South Africa: Energy Crisis Committee releases progress report

General

PRETORIA, The South African Government has announced a series of interventions aimed at solving the country’s worsening power crisis and easing the ongoing load shedding.

Through the Presidency, the National Energy Crisis Committee (NECOM) on Saturday released a six-month update on progress in the implementation of the Energy Action Plan.

Among these are Eskom’s programme to buy power from companies with available generation capacity through a standard offer.

“The first contracts are expected to be signed in the coming weeks,” the Presidency said in a statement.

Another intervention contained in the document will see government departments cutting red tape and streamlining regulatory processes for energy projects. This will include reducing the timeframe for environmental authorisations and registration, while negotiations are underway to secure a potential 1,000 MW from neighbouring countries starting this year.

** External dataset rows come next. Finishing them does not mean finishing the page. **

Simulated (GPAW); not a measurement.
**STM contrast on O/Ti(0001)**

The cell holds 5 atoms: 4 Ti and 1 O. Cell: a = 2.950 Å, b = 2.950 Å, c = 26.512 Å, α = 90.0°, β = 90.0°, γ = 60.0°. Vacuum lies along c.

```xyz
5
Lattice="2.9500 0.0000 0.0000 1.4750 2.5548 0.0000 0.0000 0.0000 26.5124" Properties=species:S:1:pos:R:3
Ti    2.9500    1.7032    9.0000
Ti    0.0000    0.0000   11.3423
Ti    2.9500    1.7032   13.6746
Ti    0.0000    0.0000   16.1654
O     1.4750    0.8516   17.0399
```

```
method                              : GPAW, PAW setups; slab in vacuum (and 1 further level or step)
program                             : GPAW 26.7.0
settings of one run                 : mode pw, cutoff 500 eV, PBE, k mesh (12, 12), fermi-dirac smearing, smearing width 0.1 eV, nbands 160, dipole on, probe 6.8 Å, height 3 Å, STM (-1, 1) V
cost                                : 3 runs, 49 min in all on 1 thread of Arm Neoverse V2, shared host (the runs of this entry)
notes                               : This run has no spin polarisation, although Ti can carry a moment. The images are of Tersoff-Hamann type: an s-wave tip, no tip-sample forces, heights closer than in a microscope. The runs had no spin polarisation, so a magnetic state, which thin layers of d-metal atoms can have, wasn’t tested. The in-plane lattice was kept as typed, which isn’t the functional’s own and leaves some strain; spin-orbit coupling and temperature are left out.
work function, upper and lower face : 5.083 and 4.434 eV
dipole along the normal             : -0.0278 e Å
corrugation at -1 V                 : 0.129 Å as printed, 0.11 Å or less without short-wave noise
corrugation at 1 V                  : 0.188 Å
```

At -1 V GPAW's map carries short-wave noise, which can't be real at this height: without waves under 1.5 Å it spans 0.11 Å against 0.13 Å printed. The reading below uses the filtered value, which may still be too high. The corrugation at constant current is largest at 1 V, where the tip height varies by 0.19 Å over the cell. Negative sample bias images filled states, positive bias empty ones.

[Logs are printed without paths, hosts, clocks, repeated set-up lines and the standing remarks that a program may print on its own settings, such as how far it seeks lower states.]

“The declining energy availability factor of Eskom’s fleet reflects the cumulative impact of historical underinvestment in maintenance and assets, exacerbated by flaws in the design of new power stations in the last decade,” the NECOM said.

To respond to the severe impact of load shedding on households, small businesses and the economy as a whole, President Cyril Ramaphosa announced measures in 2022 to improve the performance of existing power stations and add new generation capacity.

The NECOM, a body run by the President’s Office, was established to coordinate government’s response and ensure swift implementation of the plan.

Ramaphosa convened a special meeting over load shedding as Eskom implemented extended Stage 6 load shedding. He cancelled his travel plans to Davos, Switzerland, in order to deal with the crisis.

According to the Presidency, the Head of State has also engaged with a wide range of stakeholders and leaders to ensure a collective response to this national challenge.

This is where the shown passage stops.